Peaces

Helen Oyeyemi

Allen & Unwin

Otago Daily Times, September 4th 2021

It is not often as a reviewer that I am lost for words, but Helen Oyeyemi’s astonishing and beautiful new novel is almost impossible to summarise.

The story opens as Otto and Xavier Shin, accompanied by their mongoose Árpád Montague XXX, embark on their non-honeymoon honeymoon – a 5-day “Lakes and Mountains” tour. Which lakes and mountains are not specified on the ticket, nor the countries through which they will pass. All they know is the name of the train and carriage in which they are travelling, information “just imprecise enough to stir [the] imagination”, and a description that applies as much to the reader as to the read.
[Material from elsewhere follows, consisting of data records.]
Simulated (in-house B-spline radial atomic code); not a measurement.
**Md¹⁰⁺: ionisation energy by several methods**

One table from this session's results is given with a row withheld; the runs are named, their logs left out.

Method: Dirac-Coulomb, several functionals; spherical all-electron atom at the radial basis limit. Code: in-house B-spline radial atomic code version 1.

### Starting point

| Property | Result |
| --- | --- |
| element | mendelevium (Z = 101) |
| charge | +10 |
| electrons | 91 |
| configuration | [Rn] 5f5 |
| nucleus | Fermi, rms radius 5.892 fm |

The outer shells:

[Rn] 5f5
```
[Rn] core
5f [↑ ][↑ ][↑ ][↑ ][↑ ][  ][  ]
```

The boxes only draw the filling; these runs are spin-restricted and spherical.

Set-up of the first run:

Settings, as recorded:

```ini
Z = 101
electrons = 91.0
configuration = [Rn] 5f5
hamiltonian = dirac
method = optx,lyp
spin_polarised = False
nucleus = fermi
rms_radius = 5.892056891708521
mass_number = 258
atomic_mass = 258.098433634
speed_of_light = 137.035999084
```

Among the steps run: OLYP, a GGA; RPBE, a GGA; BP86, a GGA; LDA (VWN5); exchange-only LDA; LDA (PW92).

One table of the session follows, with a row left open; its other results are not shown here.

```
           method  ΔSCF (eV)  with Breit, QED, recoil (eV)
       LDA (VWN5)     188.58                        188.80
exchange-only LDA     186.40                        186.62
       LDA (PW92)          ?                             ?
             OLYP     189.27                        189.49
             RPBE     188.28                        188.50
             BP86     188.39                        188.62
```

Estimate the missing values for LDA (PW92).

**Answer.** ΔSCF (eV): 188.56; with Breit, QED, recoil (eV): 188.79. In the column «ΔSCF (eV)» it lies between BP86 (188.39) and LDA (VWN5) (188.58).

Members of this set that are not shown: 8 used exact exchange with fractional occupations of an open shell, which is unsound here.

That this will be no ordinary journey is immediately apparent. For a start, the carriages are identified not by number but by name and include a library car, a postal-sorting carriage, a portrait gallery, a sauna, a greenhouse, and a bazaar. The first car they enter is upside down, and when they eventually find Clock carriage – their allocated berth – it has no internal lighting, leaving them literally and figuratively in the dark.

As the pair soon discover, the train is deserted except for themselves and three others: its owner, Theremin Viruoso Ava Kapoor, driver and head of security Allegra Yu, and Laura de Souza, a representative of a company to whom Ava is deeply in debt. Despite their diverse backgrounds, it soon becomes clear all are connected in a way that Otto begins to suspect is more than coincidental. And at the centre of it all stands a sixth character, Přemysl Stojaspal, a man singularly conspicuous by his absence. Despite being employed to play him to sleep at night for several years, Ava insists she has never met the man (whether this is due to her own wilful blindness, some peculiarity on his part, or the fact that he does not exist at all is unclear). For her kindness to his son, Přem’s father has made Ava the sole beneficiary of his considerable fortune. This inheritance is, however, contingent on her being of sound mind on her thirtieth birthday and, as each of the travellers share their individual story, Otto becomes convinced that Přem has brought each of them together on the eve of the anniversary in order to enact an elaborate revenge.

The story unfolds with a dreamlike logic, with recurring images and themes playing out through multiple iterations: Women choke on stones;  men seek retribution for a misappropriated fortune; Otto encounters indescribable or indiscernible strangers. Even Přem’s deft orchestration of events mirrors the way Ava manipulates invisible forces to draw music from the air. Somebody is clearly being gaslit, but it is not clear who: Ava? Přem? Otto? Xavier? You and I?

Maybe it is all of the above. Otto is, after all, an unreliable narrator: truthful [but] not with words…You’d be stupid to take anything [he] says at face value.” And oh, what words they are! Vividly surreal, the writing resounds with an Alice-in-Wonderland absurdity that is by turns hilarious, terrifying and utterly compelling. Every scene brings a fresh revelation, and it is impossible to guess what lies beyond the next corner. In the end I decided to stop trying to make sense of things and just went along for the ride.

Peaces is the perfect antidote to the bizarreness of today’s reality, and the first thing I wanted to do when I turned the final page was to go straight back to the beginning and start again.